Bank credit growth accelerates led by industry infrastructure and retail demand
India’s bank credit cycle is showing renewed strength, with broad-based acceleration across industry, services, and retail segments. RBI data signals a strengthening investment and consumption environment, though underlying risks remain around credit quality and sector concentration.
By Finblage Editorial Desk
6:30 pm
30 March 2026
India’s credit landscape is witnessing a notable upswing, with fresh data released by the Reserve Bank of India pointing to a broad-based acceleration in lending activity across key sectors of the economy.
According to RBI’s sectoral deployment data for February 2026, bank credit to industry grew 13.5% year-on-year for the fortnight ended February 28, significantly higher than the 7.5% growth recorded in the corresponding period last year. The data, compiled from 41 scheduled commercial banks accounting for roughly 95% of total non-food credit, suggests a meaningful revival in industrial credit demand after a prolonged period of subdued corporate borrowing.
This recovery in industrial credit appears to be anchored in core sectors such as infrastructure, engineering, chemicals, petroleum-related products, and textiles. These sectors have historically been cyclical but are now showing renewed borrowing appetite, potentially reflecting both capacity expansion and working capital requirements. The link between credit growth and infrastructure spending is particularly notable, given the government’s continued capital expenditure push.
At a broader level, non-food bank credit expanded 14.3% year-on-year as of the reporting fortnight, up from 11.1% a year ago. This acceleration indicates that credit growth is no longer limited to retail segments but is increasingly supported by productive sectors of the economy.
One of the key shifts visible in the data is the improvement in credit flow across enterprise sizes. Loans to micro, small, and medium enterprises (MSMEs) continued to grow at a double-digit pace, while credit to large industries also showed a pickup. This is significant because earlier phases of credit expansion were largely skewed toward retail lending, with corporates deleveraging. The current trend suggests a more balanced credit cycle.
The services sector, meanwhile, continues to remain a strong pillar of credit growth. Lending to services grew 16.3% year-on-year, compared to 11.7% in the previous year. This was driven primarily by increased bank exposure to non-banking financial companies (NBFCs) and commercial real estate. The rise in NBFC funding indicates continued intermediation through shadow banking channels, while higher exposure to commercial real estate reflects improving sentiment in urban demand and office leasing activity.

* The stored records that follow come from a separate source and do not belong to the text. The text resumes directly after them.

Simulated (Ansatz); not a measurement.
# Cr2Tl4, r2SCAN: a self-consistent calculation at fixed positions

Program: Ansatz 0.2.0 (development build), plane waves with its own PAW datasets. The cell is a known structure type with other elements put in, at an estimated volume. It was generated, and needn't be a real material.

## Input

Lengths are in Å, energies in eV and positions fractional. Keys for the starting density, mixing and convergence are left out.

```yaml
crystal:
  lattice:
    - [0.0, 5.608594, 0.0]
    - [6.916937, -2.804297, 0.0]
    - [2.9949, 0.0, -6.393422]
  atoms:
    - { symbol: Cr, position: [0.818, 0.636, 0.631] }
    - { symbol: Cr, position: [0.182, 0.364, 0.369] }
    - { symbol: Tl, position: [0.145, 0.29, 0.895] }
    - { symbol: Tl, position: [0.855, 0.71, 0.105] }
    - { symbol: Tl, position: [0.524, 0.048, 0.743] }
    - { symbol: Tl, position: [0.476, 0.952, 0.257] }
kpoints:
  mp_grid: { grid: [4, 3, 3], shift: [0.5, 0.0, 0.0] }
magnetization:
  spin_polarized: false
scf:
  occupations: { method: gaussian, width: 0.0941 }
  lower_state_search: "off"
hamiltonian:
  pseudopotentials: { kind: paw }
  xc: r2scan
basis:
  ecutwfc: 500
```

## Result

Retail lending also remains robust, with personal loans growing 15.2% year-on-year, up from 11.7% a year ago. Housing loans continued to grow steadily, while vehicle loans and loans against gold jewellery recorded sharp expansion. This suggests that consumption demand remains resilient despite elevated interest rates over the past year.
Agriculture and allied activities recorded credit growth of 12.3%, marginally higher than 11.4% in the previous year. While not as strong as other segments, this steady expansion indicates stable rural credit demand.
From a macroeconomic standpoint, the data points to a synchronized credit expansion across consumption, investment, and services—an important signal for economic momentum heading into FY27. The pickup in industrial credit, in particular, may indicate early signs of a private capex cycle revival, which has been a missing piece in India’s growth story for several years.
However, the quality and sustainability of this credit growth will be closely monitored. Rapid expansion in segments like NBFC lending, unsecured retail loans, and real estate has historically been associated with asset quality risks if not matched by income growth and cash flow visibility.
For Indian markets, this data is incrementally positive, especially for the banking and financial sector. Strong credit growth typically supports net interest income expansion for lenders and improves earnings visibility. It also reinforces the broader economic growth narrative, which is critical for equity market valuations.
Sectorally, infrastructure, capital goods, and industrials could see improved sentiment if the credit flow translates into actual project execution and order inflows. Similarly, NBFCs and real estate-linked plays may benefit from continued credit availability.